Hackers Strike College, Demand $2 Million Ransom in Mobile Payments Tool Bitcoin

July 15, 2019         By: Steven Anderson

We don’t usually hear much news about schools, what with this being summer and all, and most schools are shuttered except for the abbreviated schedules of those engaged in summer classes. One school made some serious news today, thanks in part to a mobile payments platform that’s brought with it its share of controversy and then some: hackers recently hit the Monroe College computer system, launching a ransomware attack that brought with it a major demand: $2 million, payable in bitcoin.

The attack struck at 6:45 on Wednesday morning, reports note, and word only got out a while thereafter. Once inside the system, the hackers shut down much of it, demanding 170 bitcoin to unlock the system and bring everything back to normal. That comes out to about $1.962 million as of this writing, and given the downright mercurial nature of bitcoin these days, may only be worth about $170 by the time it’s actually paid.

The NYPD, meanwhile, is treating this as “…a grand larceny committed by extortion,” and is investigating appropriately.

As for the college, it’s not taking things lying down. A rep for the college noted “We are, in fact, under cyberattack. A lot of our systems are being held — we do not have access at the moment. We are obviously taking this very seriously … but we’ve rolled up our sleeves. Monroe was founded in 1933, and what that means is we know how to teach the old-fashioned way.”

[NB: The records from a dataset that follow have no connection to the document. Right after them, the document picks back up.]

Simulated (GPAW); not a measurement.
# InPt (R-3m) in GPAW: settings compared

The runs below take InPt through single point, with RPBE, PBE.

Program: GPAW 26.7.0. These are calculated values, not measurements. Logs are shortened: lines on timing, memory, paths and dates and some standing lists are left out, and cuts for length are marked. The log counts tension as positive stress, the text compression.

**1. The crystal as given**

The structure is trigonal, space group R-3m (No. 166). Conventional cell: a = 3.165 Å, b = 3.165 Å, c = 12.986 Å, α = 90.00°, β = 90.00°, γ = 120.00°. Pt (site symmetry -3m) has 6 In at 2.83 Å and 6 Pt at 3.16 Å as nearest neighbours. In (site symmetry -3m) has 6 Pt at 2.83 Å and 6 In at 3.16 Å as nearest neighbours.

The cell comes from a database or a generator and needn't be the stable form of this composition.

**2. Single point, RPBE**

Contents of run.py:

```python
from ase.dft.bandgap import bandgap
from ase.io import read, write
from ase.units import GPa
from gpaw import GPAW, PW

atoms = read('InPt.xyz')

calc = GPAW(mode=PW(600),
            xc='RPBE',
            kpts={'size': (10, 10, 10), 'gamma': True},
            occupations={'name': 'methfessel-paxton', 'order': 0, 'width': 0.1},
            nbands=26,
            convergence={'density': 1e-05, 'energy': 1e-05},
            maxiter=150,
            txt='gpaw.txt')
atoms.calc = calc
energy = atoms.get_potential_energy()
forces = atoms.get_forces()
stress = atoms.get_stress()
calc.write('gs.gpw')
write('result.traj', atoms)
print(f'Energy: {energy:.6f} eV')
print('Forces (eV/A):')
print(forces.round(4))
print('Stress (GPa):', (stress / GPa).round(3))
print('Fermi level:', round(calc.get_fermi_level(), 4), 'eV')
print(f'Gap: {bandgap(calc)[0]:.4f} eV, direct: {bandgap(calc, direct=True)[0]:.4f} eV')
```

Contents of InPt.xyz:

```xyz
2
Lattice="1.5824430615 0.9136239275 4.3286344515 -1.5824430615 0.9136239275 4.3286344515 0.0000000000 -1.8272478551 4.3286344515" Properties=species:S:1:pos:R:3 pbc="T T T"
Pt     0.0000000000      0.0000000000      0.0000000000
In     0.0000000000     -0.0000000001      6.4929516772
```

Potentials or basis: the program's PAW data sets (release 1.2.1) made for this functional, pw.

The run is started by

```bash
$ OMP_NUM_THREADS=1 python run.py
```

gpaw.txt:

Once again we get a prime example of one of the greatest points in cybersecurity that ever directly connected to mobile payments: keep offline backups. Whether it’s a cloud-based backup service, or an air-gapped storage operation on-site, or even both at once, it doesn’t matter. You pull the teeth from ransomware by making it easy to recover from, not by paying thugs millions to get back what you should have had all along.

It’s also an indisputable black eye to the cryptocurrency concept, and one that didn’t need anymore. This is still one of the best means around to accomplish cross-border mobile payments, and being treated as the instrument of cyber low-lifes does it a great disservice.